Those are the words of UCI spokesman Enrico Carpani in the wake of the news that Lance Armstrong’s federal case had collapsed. So it seems that the UCI have struck a major blow against anti-doping that Jan Ullrich, the retired 1997 Tour de France winner, has just been banned from cycling for two years from August 22nd 2011, and had his results from 2005 up to his official retirement in 2007 stripped.
The latest, and probably last, victim of Operación Puerto, in which every Spanish rider involved was acquitted by their own courts, and Alejandro Valverde/Valv. Piti was only caught due to the intervention of the Italian National Olympic Committee (CONI)* learnt of his fate today, more than five years after the original allegations came to light. In January 2010, the Disciplinary Chamber of Antidoping Schweiz (Ullrich lives in Switzerland and rode under a Swiss license) closed the case on Ullrich, ruling that Swiss Olympic had no jurisdiction over the rider since his retirement.
The UCI then appealed this decision, even pushing for a lifetime ban for Ullrich on the basis of his previous six-month suspension for out-of-competition amphetamine use. CAS dismissed this possibility, as the infraction would not constitue a doping violation under the rules of the present day and was thus not eligible to be taken into account when determining a punishment under the UCI’s ‘second strike’ rule.
Ullrich is now ineligible to work in cycling for one year and six months.
Francisco Mancebo, named in Puerto but cleared by the Spanish courts, must be happy that he inherits Ullrich’s third place at the 2005 Tour de France, the major result that Ullrich has had taken away.
The top 10 of that race makes for some quite ridiculous reading in light of this decision:
1: Lance Armstrong
2: Ivan Basso
3. Francisco Mancebo
4. Alexandre Vinokourov
5. Levi Leipheimer
6. Michael Rasmussen
7. Cadel Evans
8. Floyd Landis
9. Oscar Pereiro
10. Christophe Moreau
It would seem that Carpani’s statement should have been applied to this case too. What is the point in taking away one riders achievement when the rest of the result looks as it does?
Six of those riders have been sanctioned at some point in their careers and Armstrong, Mancebo and Pereiro have each been caught up in various scandals and accusations. Cadel Evans is the only rider in the 2005 Tour de France top 10 that hasn’t had his name tarnished by doping.

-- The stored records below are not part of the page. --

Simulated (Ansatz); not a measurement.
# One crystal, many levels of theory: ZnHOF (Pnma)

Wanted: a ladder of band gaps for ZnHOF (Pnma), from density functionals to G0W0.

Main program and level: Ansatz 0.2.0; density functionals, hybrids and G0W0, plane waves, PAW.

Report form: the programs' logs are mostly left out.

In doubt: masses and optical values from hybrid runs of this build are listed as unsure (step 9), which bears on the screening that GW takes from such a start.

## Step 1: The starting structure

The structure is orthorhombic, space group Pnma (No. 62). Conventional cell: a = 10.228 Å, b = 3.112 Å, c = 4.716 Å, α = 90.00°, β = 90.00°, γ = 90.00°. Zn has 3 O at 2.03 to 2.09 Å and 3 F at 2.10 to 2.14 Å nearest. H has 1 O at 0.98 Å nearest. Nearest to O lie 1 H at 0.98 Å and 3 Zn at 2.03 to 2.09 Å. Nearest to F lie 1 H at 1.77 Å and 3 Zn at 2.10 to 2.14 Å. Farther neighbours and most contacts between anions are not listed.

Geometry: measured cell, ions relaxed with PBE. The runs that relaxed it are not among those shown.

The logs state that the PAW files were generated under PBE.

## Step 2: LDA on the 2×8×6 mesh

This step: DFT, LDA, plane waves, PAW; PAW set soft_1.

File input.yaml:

As Der Kaiser himself said “Whoever still can’t put one and one together about what happened in cycling is beyond my help”
The full press release of the CAS decision can be found here, and the 23-page final award can be found here.
*Michele Scarponi/Zapatero, Jörg Jaksche/JJ and Ivan Basso/Birillo are the only other riders who have been sanctioned as a result of the original investigation by the Guardia Civil.